The described sector alignment process do not block the CPU as is the case for the previously described prior art process, since the task(s) of the CPU is de-coupled from the relatively much slower Disk I/O, as opposed to the three steps of prior art, where Disk I/O is needed after each step.

Further, no actual data is copied, since only references to the data, i.e. tuples, are copied between SGLs which greatly reduces storage and bandwidth requirements.

In the sector alignment according to the present invention, the “modifying” part now happens “automatically”, because the main memory is now part of the read as well as the write commands. The only restriction now is that the write may only take place after the read has resulted in the requested data in the requested memory locations. Such restrictions are easily handled by a disk scheduler on top of the storage device, as already known. That scheduler can now also easily optimize the throughput of the storage device.
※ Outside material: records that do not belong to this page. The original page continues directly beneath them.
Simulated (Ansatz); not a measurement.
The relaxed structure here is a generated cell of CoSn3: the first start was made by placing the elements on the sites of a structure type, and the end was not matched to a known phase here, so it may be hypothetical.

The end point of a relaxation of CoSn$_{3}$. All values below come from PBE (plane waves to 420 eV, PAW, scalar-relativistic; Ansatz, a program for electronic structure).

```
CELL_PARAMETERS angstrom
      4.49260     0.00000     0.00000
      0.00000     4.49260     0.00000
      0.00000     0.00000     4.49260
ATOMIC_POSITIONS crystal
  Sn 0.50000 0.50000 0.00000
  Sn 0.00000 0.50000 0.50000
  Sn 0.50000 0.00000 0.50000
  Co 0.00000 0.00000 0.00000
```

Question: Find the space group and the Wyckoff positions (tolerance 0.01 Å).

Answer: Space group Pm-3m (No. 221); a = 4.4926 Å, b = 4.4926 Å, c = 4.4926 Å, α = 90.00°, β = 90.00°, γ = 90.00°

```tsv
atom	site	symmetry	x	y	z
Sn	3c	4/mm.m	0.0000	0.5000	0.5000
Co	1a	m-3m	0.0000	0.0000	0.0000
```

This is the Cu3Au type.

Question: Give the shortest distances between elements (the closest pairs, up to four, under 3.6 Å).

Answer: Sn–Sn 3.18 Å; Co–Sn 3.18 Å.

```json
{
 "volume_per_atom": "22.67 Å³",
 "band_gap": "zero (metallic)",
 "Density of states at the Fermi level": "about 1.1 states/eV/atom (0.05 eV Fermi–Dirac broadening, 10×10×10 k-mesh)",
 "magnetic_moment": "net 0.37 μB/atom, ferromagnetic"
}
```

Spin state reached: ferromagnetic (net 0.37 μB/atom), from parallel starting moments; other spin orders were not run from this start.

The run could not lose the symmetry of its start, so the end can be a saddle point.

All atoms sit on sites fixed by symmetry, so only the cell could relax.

In a situation where the entire data area referenced by a tuple in the Disk Input SGL (201 in FIG. 3a) is within a single sector it is only necessary to pre-fetch once and not twice as above, since this sector is both head and tail. In this situation the pre-fetch has to be done before any writing. The sector alignment process may then e.g. be reading the single sector from the storage device (506) and store it in a temporary sector (217; 218), and after the single sector is read writing the head of the single sector if the data to be transferred does not start at a sector boundary (S.B.), writing the data to be transferred, and writing the tail of the single sector if the data to be transferred does not end at a sector boundary (S.B.).

The function of the variouag tuples is summarised in the following table:

Unit Description (a1′, l1′) Head sector. Is a temporary buffer that can hold exactly one sector. For a1′, no sector alignment requirements hold. Corresponds to (A2, L2). Read. (a2′, l2′) Tail sector. Idem. Corresponds to (A3, L3). Read. (a3′, l3′) The head of the head sector. The part of the sector that may not be touched. So, a3′ is equal to a1′, but l3′ < l1′. Write. The units a3′, a1, a2, a3, a4′ correspond to (A4, L4). (a1, l1) Is the original (a1, l1) from FIG. 3a. Write. (a2, l2) Is the original (a2, l2) from FIG. 3a. Write. (a3, l3) Is the original (a3, l3) from FIG. 3a. Write. (a4′, l4′) The tail of the tail sector. The part of the sector that may not be touched. Note that a2′ + l2′ is equal to a4′ + l4′, they both end at the end of the tail sector. Write.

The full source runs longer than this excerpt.